We lived principally on beef steak, tea, and damper. Philip cut his bread and beef with his bowie knife as long as it lasted. Every man passing by could see that we were formidable, and ready to defend our gold to the death--when we got it. But the bowie was soon useless; it got a kink in the middle, and a curl at the point, and had no edge anywhere. It was good for nothing but trade.

A number of our shipmates had put up tents in the neighbourhood, and at night we all gathered round the camp fire to talk and smoke away our misery. One, whose name I forget, was a journalist, correspondent for the 'Nonconformist'. Scott was an artist, Harrison a mechanical engineer. Doran a commercial traveller, Moran an ex-policeman, Beswick a tailor, Bernie a clogger. The first lucky digger we saw, after Picaninny Jack, came among us one dark night; he came suddenly, head foremost, into our fire, and plunged his hands into the embers. We pulled him out, and then two other men came up. They apologised for the abrupt entry of their mate. They said he was a lucky digger, and they were his friends and fellow-countrymen. A lucky digger could find friends anywhere, from any country, without looking for them, especially if he was drunk, as was this stranger. They said he had travelled from Melbourne with a pack horse, and, near Mount Alexander, he saw a woman picking up something or other on the side of a hill. She might be gathering flowers, but he could not see any. He stopped and watched her for a while and then went nearer. She did not take any notice of him, so he thought the poor thing had been lost in the bush, and had gone cranky. He pitied her, and said:

"My good woman, have you lost anything? Could I help you to look for it?"

"I am not your good woman, and I have not lost anything; so I don't want anybody to help me to look for it."
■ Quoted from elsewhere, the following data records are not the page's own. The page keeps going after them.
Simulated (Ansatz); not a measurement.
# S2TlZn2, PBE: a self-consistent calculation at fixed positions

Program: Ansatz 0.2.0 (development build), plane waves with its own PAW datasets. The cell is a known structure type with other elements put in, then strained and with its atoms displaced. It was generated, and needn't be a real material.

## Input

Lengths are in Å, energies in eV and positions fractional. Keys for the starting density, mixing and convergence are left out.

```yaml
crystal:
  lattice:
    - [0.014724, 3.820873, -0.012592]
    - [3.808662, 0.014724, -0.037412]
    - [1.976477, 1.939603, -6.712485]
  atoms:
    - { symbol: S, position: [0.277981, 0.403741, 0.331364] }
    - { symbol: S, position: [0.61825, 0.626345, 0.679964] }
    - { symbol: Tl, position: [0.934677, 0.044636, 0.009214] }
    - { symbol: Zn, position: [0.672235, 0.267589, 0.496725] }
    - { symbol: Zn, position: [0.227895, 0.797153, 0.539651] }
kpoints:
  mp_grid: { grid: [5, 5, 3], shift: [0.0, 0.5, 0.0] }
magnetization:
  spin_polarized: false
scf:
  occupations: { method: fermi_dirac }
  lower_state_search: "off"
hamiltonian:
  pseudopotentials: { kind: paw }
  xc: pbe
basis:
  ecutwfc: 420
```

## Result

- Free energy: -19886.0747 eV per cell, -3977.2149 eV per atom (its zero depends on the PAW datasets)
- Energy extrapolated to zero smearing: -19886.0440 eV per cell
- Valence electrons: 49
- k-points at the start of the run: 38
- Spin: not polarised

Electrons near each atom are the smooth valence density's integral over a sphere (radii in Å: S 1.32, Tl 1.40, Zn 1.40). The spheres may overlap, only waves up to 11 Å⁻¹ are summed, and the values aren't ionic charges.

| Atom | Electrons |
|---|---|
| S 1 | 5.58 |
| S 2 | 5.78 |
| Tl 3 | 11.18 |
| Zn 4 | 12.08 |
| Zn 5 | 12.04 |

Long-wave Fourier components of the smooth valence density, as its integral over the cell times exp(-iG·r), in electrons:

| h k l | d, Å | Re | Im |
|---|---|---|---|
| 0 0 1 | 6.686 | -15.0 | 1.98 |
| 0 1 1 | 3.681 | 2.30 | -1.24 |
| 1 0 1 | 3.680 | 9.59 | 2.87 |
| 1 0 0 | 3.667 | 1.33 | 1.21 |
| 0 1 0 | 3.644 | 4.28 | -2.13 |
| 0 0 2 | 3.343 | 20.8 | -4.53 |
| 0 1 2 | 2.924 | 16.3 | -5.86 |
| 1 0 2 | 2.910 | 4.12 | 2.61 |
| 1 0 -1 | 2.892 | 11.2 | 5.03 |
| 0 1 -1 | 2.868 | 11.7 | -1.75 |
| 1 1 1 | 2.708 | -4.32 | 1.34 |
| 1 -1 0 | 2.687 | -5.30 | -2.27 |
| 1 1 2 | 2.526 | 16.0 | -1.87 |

He was now quite sure she was cranky. She stooped and picked up something, but he could not see what it was. He began to look on the ground, and presently he found a bright little nugget of gold. Then he knew what kind of flowers the woman was gathering. Without a word he took his horse to the foot of the hill, hobbled it, and took off his swag. He went up the hill again, filled his pan with earth, and washed it off at the nearest waterhole. He had struck it rich; the hill-side was sprinkled with gold, either on the surface or just below it. For two weeks there were only two parties at work on that hill, parties of one, but they did not form a partnership. The woman came every day, picking and scratching like an old hen, and went away at sundown.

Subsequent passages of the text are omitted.